Education-Related Tax Benefits
Over the past decade, higher education has become more and more expensive, making it especially important for parents and students to take advantage of available education-related tax benefits. If you or your child are thinking about applying for college, you should consider speaking with an experienced tax attorney who can help you apply for applicable benefits and tax credits.
College Tax Credits
There are two main college tax credits that students may qualify for: the American Opportunity Tax Credit (AOTC) and the Lifetime Learning Credit (LLC). The AOTC is a tax credit available to students or their parents, spouses, or dependents and applies to education-related expenses for the first four years of higher education, including tuition, enrollment costs, and course materials. Those who are eligible can receive a credit of up to $2,500 per student. In fact, if the credit brings the amount that a taxpayer owes to zero, he or she can receive a refund of as much as 40 percent of the remaining credit. Taxpayers are also allowed to claim this credit for a student enrolled in the first months of January of next year, as long as expenses were paid in 2017.

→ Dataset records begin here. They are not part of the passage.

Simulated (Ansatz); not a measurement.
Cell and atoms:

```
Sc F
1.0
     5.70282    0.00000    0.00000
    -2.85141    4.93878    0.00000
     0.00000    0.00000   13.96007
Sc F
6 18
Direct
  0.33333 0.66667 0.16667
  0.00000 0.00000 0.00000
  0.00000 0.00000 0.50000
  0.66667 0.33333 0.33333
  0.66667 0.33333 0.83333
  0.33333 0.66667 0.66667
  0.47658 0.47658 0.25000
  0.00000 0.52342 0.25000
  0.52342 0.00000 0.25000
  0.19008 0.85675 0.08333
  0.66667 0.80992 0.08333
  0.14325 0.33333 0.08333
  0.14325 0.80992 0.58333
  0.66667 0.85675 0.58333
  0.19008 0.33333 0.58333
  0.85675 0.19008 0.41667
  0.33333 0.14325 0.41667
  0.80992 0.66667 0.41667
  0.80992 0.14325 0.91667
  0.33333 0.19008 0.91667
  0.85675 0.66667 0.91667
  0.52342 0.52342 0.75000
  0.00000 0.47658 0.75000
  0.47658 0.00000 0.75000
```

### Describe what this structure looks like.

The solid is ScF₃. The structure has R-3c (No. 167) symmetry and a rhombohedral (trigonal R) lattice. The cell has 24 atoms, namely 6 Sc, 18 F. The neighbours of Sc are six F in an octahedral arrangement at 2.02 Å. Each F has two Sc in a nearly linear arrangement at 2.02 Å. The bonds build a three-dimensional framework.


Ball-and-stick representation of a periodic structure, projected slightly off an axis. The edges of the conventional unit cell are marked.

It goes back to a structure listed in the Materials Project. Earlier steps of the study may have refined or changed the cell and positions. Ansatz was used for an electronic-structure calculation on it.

The Lifetime Learning Credit has a maximum benefit of $2,000 and applies to both graduate and undergraduate students for tuition and enrollment fees, but does not cover books and course materials. Unlike the AOTC, this benefit is available for an unlimited number of tax years, although the limit on the benefit will be applied to each tax return and not to each student.
Additional Benefits
Aside from tax credits, there are a number of education-related tax benefits that are designed to assist parents and students pay for higher education. For example, scholarship and fellowship grants are not taxed if they are used to pay for tuition, books, and enrollment fees. Taxpayers can also make use of an interest deduction of up to $2,500 every year on qualifying student loans if the funds are used for tuition, fees, room and board, books, and other course materials. Earnings contributed to a Qualified Tuition Program, which are more commonly known as 529 Plans and act as college savings accounts operated by a state or educational institution, are not subject to federal tax, although contributions are not deductible.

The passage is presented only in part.